To swivel back to Benitez in the historic 2005 season. First there was the incredible 3-1 win over Olympiakos, a crunch night at Anfield where Gerrard etched his name into Champions League legend. Then, Liverpool proceeded to win all three knockout ties at Anfield – the excellent 3-1 home win against Leverkusen that set up a 6-2 aggregate win, a brilliant 2-1 win over favourites Juventus that ended up being enough to make the last four, and the tense, tight 1-0 win over Chelsea that proved enough to send the Reds to Istanbul.
06-07, Liverpool’s next historic Champions League run, was also an interesting one, albeit one that relied slightly less heavily on Anfield. Nevertheless, the Reds still won six games out of seven at home that year, seeing off Maccabi Haifa in the qualifiers, Bordeaux, Galatasary, PSV (twice both in the groups and then in the quarters having already sealed the tie with a 3-0 away win in the first leg) and ultimately Chelsea in the semi-finals, another 1-0 win followed by a horribly tense penalty shootout. The only team to travel to Anfield and win that year were reigning European Champions Barcelona, who still crashed out on away goals having lost 2-1 at the Nou Camp (Liverpool remain the only English side to ever win there).
There were even more wins to come there in Rafa’s years, as Liverpool saw off Toulouse, Porto, Besiktas, Inter Milan and Arsenal in 07-08 on their way to the semi-finals before another clash with Chelsea. This time the Blues got the better of Liverpool, a 1-1 draw at Anfield in the first leg enough for Chelsea, who won the second leg at the Bridge. Nevertheless, Marseille were the only team to win at Anfield that year.
And it was, frustratingly, Chelsea again who saw off the Reds, the only team to win at Anfield in the 08-09 season that saw the mighty Real Madrid come to Anfield and have their goalkeeper be the man of the match … in a game that they lost 4-0. This is probably the best example of what we’re talking about in this article – a team that was one of the best in Europe, rocking up to Anfield, and not knowing quite what hit them as Liverpool produced one of their greatest wins in the competition.
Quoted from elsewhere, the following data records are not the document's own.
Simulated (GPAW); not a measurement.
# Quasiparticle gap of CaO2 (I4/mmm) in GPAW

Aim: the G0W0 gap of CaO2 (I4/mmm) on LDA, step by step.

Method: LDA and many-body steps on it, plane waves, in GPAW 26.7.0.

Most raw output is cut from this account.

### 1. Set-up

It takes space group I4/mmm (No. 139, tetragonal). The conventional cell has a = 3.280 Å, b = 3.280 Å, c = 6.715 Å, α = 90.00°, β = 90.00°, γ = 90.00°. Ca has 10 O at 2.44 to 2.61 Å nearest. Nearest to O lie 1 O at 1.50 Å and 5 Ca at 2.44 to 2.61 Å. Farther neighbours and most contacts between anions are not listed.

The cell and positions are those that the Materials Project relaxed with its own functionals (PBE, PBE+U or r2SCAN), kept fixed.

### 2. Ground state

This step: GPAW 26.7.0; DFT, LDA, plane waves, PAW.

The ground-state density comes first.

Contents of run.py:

And whilst that level of result isn’t necessarily required on Tuesday, it absolutely would be useful. This Liverpool side have demonstrated that they’re a different animal in Europe, but their patchy away form under Klopp in Europe means that they absolutely need to make the most of fortress Anfield – especially against a team of the calibre of Bayern Munich.
For me, this is a tie that will be won or lost on Tuesday night – leaving it in the balance before the second leg at the Allianz would set Liverpool at a significant disadvantage. They need to make the most of their incredible home form under Klopp, make the most of Anfield while they have it, and do what they’ve done time after time at home over the years in Europe, both under Klopp and Benitez, and of course even before that.
Win the game in the first leg. Keep a clean sheet and put the away goals in play. 2-0 would be a dream result right now, and what’s scary is that this Liverpool side, which are actually arguably even potentially better than Bayern on paper, are not only more than capable of delivering that, but capable of delivering better still.
This is a Liverpool side that less than 12 months ago upset the apple cart against Man City, and then systematically took Roma apart – both using the first leg at Anfield as a weapon, well aware that with the second leg away from home, they needed to take a lead there.
And this Liverpool side is better than that Liverpool side. They’re probably better than the side that beat Juventus in 05 and the side that took apart Barcelona at the Camp Nou, and they’re arguably on a par with the 09 side that gave Madrid a hiding. This Bayern Munich side are an incredibly good team, with fantastic European pedigree, but they don’t look like being Champions of Europe this year, at this point they look like they might struggle to be Champions of Germany, sitting potentially five points behind Dortmund when they kick off against the Reds on Tuesday.
None of this is to say that Liverpool are favourites, or can afford to show complacency. Losing VVD and being down to the barebones at centre-back before the first leg is a huge blow, and one that it’s essential that Liverpool get through if they’re to stand a chance of making the last eight.
But Anfield has done magical things before in Europe, and this Liverpool are incredibly well-placed to deliver another incredible European night. Let’s just hope that they do so.